ClimABC

A

Adaptation is a society’s ability to adapt to the consequences of climate change. Heat stress, flooding (including sea level rise) and drought are the main consequences of climate change.

 

C

Conference of the Parties (COP) is an annual meeting of the “Parties”, which are the countries that signed the UN Framework Convention for Climate Change (UNFCCC).

 

E

Emission Trading System (ETS) is a market for greenhouse gases that is managed by the European Union, in which allowances for GHG emissions by energy-intensive industries, such as electricity production and aviation, are traded. Together these sectors are responsible for 40% of total emissions in the European Union. One emission allowance gives the right to companies in these sectors to emit one tonne of CO2 or CO2 equivalent. The total number of allowances is capped and that amount decreases on a yearly basis. This decreasing cap forces companies in those sectors to either buy additional allowances (current price at EUR 60 per allowance) or reduce their emissions. The proceeds from the sale of allowances flow back to Member States and the Climate Fund.

 

Non-ETS emissions make up the remaining 60% of total EU emissions. They include agriculture, housing, waste and transport (excluding aviation). Non-ETS emission reduction targets are agreed at a global level, as well as at European and national levels.

 

G

Greenhouse gases are defined as carbon dioxide CO2, methane CH4, nitrous oxide N2O, hydrofluorocarbons HFCs, perfluorocarbons PFCs, sulphur hexafluoride SF6 and nitrogen triphosphate. Carbon dioxide (CO2) is the most important of greenhouse gases. Emissions, that is the release, of greenhouse gases into the atmosphere are therefore monitored in carbon dioxide equivalents, or CO2 equivalents.

 

 

M

Mitigation, or climate change mitigation, are the set of policies aimed at decreasing the speed and magnitude of global warming. In concrete terms, mitigation means reducing man-made emissions of greenhouse gases.

 

N

Net zero” refers to a state in which there is a balance between the greenhouse gases going into the atmosphere and the ones removed out of the atmosphere. Achieving net zero does not mean that we stop emitting greenhouse gasses, but it means that we do not emit more than we remove out of the atmosphere.
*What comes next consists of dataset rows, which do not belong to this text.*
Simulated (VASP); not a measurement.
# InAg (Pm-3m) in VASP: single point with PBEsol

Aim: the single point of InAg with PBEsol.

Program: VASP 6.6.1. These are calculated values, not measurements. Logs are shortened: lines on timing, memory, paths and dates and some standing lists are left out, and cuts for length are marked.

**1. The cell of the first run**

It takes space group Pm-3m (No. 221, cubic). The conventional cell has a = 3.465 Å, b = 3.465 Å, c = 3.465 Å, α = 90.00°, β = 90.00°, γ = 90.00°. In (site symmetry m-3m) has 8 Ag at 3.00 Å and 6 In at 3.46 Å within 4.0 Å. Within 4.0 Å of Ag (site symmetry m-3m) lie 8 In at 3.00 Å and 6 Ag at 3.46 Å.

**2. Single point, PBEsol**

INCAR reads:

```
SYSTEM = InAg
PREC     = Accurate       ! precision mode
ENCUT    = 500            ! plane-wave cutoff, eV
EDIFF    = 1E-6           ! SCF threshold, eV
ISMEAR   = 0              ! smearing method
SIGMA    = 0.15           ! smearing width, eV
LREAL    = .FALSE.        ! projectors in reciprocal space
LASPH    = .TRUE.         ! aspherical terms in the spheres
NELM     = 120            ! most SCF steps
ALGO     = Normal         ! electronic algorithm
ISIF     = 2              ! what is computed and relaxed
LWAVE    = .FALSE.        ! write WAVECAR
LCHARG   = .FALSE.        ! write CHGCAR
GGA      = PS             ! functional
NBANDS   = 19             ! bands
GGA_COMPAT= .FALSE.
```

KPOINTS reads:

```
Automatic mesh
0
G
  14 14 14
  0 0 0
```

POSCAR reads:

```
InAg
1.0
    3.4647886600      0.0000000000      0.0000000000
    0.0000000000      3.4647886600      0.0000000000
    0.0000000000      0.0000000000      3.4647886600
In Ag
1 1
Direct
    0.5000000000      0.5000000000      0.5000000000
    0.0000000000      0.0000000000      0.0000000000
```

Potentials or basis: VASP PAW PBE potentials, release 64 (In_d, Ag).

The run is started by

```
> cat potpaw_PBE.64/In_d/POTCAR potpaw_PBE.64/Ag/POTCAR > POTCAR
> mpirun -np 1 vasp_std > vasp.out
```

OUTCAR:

The term net zero is important because – for CO2 at least – this is the state at which processes causing global warming stop. The Paris Agreement underlines the need for net zero, requiring states to ‘achieve a balance between anthropogenic emissions by sources and removals by sinks of greenhouse gases in the second half of this century’ (Art. 4).

P

Parties are countries that have signed the UNFCCC, or UN Climate Convention.